And then, of course, the industry began to shake itself out and it got into a quite serious confrontation I guess with Amazon, who still is sort of the elephant in the room with eBook publishing. And they have now found themselves in a position where, I think to be honest, if they could wave a magic wand and just make e-books go away they would. I think they just really prefer they weren't around.

But I was part of that business at that point, and I was as excited an anyone. And the thing which really excited me about eBooks was I eventually moved into thriller writing and doing a long series.

I tended to rise in trilogies and I built big worlds and populated them with lots of characters. And the thing that really intrigued me about eBooks was the possibility to write stories just off the page. You would have the experience of having fans and readers email you or contact you on Twitter or Facebook.

Or they'll say, “That character,” who was a minor character in some story, they really liked them and they wanna know what's going to happen with them. But nothing is gonna happen with them because that was just something you wrote to move the main character from page 57 to page 58.

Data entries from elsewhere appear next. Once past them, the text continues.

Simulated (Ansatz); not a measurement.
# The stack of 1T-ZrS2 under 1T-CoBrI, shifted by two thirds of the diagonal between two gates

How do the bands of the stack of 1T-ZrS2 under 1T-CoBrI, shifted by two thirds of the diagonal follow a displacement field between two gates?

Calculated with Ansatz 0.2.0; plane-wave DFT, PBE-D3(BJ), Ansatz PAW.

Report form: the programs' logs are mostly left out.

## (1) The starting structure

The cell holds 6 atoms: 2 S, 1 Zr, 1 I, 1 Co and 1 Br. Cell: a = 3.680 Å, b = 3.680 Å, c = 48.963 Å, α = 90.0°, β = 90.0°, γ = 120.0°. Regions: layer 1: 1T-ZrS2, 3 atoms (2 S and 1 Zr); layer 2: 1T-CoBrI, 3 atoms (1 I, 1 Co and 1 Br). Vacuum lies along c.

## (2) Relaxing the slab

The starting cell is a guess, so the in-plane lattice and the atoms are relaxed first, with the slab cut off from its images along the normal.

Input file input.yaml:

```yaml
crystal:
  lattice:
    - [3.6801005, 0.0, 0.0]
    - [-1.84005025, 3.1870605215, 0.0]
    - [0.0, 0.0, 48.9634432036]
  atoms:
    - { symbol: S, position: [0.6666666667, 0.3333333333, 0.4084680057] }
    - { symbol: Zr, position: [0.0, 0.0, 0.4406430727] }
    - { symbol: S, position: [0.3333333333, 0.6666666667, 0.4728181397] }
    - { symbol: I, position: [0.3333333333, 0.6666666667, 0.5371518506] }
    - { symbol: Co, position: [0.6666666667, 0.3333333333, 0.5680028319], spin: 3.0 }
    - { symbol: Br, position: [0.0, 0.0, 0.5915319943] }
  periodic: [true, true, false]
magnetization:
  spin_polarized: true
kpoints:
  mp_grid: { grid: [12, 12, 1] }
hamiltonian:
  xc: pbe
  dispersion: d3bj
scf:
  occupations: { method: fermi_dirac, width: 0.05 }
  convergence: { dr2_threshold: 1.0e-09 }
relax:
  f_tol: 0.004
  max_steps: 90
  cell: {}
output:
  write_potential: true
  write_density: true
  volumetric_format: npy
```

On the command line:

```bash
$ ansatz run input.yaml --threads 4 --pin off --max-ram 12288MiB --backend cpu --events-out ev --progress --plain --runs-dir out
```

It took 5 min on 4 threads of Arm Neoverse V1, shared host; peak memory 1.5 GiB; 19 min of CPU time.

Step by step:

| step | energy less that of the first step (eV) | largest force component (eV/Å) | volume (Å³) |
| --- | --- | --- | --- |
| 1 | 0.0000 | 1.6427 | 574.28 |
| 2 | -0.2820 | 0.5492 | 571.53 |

But for whatever reason, some reader, often quite a few readers, would be deeply invested in this small character. And the thing that intrigued me about eBooks was the possibility of investigating the story lives of those characters away from the main plot and that's all I wanted to do.

What I discovered very quickly was that writing eBooks for trade publishers is a mug's game. Because you put as much effort into them as you do with a novel, but just because of the way the numbers fall you don't make a living out of it. In fact, you probably, to be truthful, you lose money writing eBooks.

I got to a place where I could think about it in terms of, “Oh, look. I'll write these eBooks as fan service and as relationship management with the publishers, but I'm not going to do them as a business.” Because doing eBooks for the publishers, that's not a business. That's madness, mate. Absolute madness.

Anyway, so that was the background to it. And at this stage, I had publishers in the UK, the U.S., Australia, a couple of other places. But the three big English language markets were the main ones.

I'd always managed to keep them in a sort of an easy balance over the years. And my American publishers came up with this idea for a franchise character, an urban fantasy, the Dave Hopper series. They wanted me to write a character that I could just keep writing for years.

So I came up with one. I really loved those books actually. At that point, they were the best books I'd ever written, and they were really funny they were the first determinately humorous books I've written since the “Falafel” and “Tasmanian Babes.”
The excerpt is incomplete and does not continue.